230 posts, read 906,019 times
Reputation: 233
Quote:
Originally Posted by Fe26 View Post
No, it will be an empire in wane. Think about Britain at it's peak vs Britain now. The US will go the same route.

I'm looking at Argentina. The vast majority of the population is still of white European descent. At least it's economy is solid and it'll get spillover from Brazil's wildly speculative (i.e. looks good on the surface) transition through industrialization. Chile and Ecuador aren't looking bad either.

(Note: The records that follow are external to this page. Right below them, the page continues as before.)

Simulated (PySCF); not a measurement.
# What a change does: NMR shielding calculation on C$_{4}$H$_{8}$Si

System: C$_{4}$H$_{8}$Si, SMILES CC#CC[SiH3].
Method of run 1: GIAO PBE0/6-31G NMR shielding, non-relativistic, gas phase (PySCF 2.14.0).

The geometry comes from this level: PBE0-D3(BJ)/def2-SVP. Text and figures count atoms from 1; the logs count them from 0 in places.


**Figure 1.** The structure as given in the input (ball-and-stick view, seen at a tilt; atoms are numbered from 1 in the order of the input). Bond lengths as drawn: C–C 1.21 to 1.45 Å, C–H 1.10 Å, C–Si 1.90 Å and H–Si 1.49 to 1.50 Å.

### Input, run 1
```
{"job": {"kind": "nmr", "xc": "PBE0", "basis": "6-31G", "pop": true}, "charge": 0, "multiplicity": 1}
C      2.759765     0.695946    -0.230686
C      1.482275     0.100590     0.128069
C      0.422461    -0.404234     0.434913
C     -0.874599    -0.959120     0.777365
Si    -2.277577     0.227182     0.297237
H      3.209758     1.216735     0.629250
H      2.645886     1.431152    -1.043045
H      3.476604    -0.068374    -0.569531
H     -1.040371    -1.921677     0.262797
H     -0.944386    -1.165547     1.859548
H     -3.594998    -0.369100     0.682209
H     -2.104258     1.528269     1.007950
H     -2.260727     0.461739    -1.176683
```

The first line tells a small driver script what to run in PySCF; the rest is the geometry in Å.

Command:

I´m not sure if I would say Brazil is having a transition through industrialization. It is going through a wildly speculative period for sure, but it is more oil and commodity speculation. Brazil really industrialized in the 1950´s and 1960´s although very unevenly. I would say now it is more of a "petrolization". In addition, you may want to take a second look at how solid the Argentine economy really is. I love Argentina. I would live there if I could, but economic stability has never been its strong point. Yes they say the economy is growing at 10% a year but inflation is high by unofficial estimates and Argentina has also been riding the commodities boom. Argentina has been in relative economic decline for more than half a century. It used to be the first world but has not put any of the reforms needed to make it permanently stable. That being said, if you have an outside source of income it would be a great place to live. You could also look at the south of Brazil if you want a place that is majority white. Many great little towns with people who still speak German, Italian, Ukranian, ect. Actually I think there are more people of Northern European decent in the south of Brazil than in Argentina (Argentina is mostly Spanish and Italian) so if you are blond northern Euro looking you might actually stand out less there than in Argentina.